The deeply ingrained, indeed, constitutionally protected, U.S. tradition of the public trial and public records has led to a system where there are few restrictions on public access to criminal record information.  Europe, by contrast, is more willing to limit the press in service of important goals such as reintegration of people with convictions. Alessandro Corda and Sarah E. Lageson have published an important new study on how this works on the ground.  Disordered Punishment: Workaround Technologies of Criminal Records Disclosure and The Rise of A New Penal Entrepreneurialism, in the British Journal of Criminology, explains how these traditions play out practically in the United States and Europe.

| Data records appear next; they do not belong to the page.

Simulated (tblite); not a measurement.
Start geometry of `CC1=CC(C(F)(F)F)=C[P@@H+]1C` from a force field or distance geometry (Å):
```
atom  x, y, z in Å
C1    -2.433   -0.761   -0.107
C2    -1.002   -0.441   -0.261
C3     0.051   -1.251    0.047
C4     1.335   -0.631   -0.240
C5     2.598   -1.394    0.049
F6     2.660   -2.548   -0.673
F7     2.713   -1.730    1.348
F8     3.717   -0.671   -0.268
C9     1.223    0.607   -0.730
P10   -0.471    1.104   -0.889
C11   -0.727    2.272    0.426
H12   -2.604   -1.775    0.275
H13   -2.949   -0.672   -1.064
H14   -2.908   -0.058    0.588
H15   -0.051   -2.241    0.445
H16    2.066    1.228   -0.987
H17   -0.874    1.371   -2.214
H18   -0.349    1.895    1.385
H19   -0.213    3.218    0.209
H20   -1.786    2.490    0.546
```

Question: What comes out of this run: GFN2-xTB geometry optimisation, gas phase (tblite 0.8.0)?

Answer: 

The paper notes that systematically in the United States, and increasingly in Europe, private actors are “extracting, compiling, aggregating and repackaging records from different sources;” as the authors put it, they are “producing” not merely reproducing criminal records.  In so doing they expand the reach of punishment.  To the extent that any random Joe or Jane can obtain criminal records, then potential associates can make decisions based on records, accurate or inaccurate, showing convictions or even mere arrests or charges which were dismissed, diverted, or led to an acquittal.

The case study of the United States notes that employers, landlords, universities and civic organizations often engage in criminal background screening, but these uses are regulated by the Fair Credit Reporting Act.   However, internet databases scrape and buy official and semi-official sources, criminal, financial, licensing, and many others, and make compilations available for a fee.  These “people search” services, thus far, have successfully claimed they are mere information aggregators not subject to FCRA: “these websites provide disclaimers warning users they are not to use the information for any sort of decision-making (such as hiring or housing decisions) but rather can only use the information for review of public records in an information-gathering spirit.” One wonders: How often might employers, landlords and other decisionmakers skip official FCRA reports and go to an unregulated, perhaps cheaper, web search?  Since the chances of getting caught and punished seem small, one might assume it happens a lot. In addition, the quality of this data is sometimes poor; are such things as expungements and set-asides pursuant to state law are reliably added to the databases?

The result is what the authors term “disordered punishment,” imposition of punishment is not restricted to the state: “Employers, insurers and landlords—but also neighbours, acquaintances and potential partners—ultimately determine whether impactful consequences are imposed and, if so, with what magnitude.”  As a result, the consequences of a crime or an accusation become unpredictable.  In some cases, the consequences will be vastly disproportionate to the underlying conduct, for example, when a serious charge has been made but dropped because authorities believe the accused is innocent or even prove the guilt of someone else.  In such cases, decisionmakers may still conclude that looking for another tenant, employee, or date is the safest course.

The paper does not propose solutions, but the CCRC project on non-conviction records may lead to some reforms that could mitigate the problem.  Perhaps the government should not make some records available at all, perhaps some entities now not subject to FCRA should be included, and at a minimum the law should be set up so that if a conviction has been subject to some sort of set-aside, that fact also must be disclosed.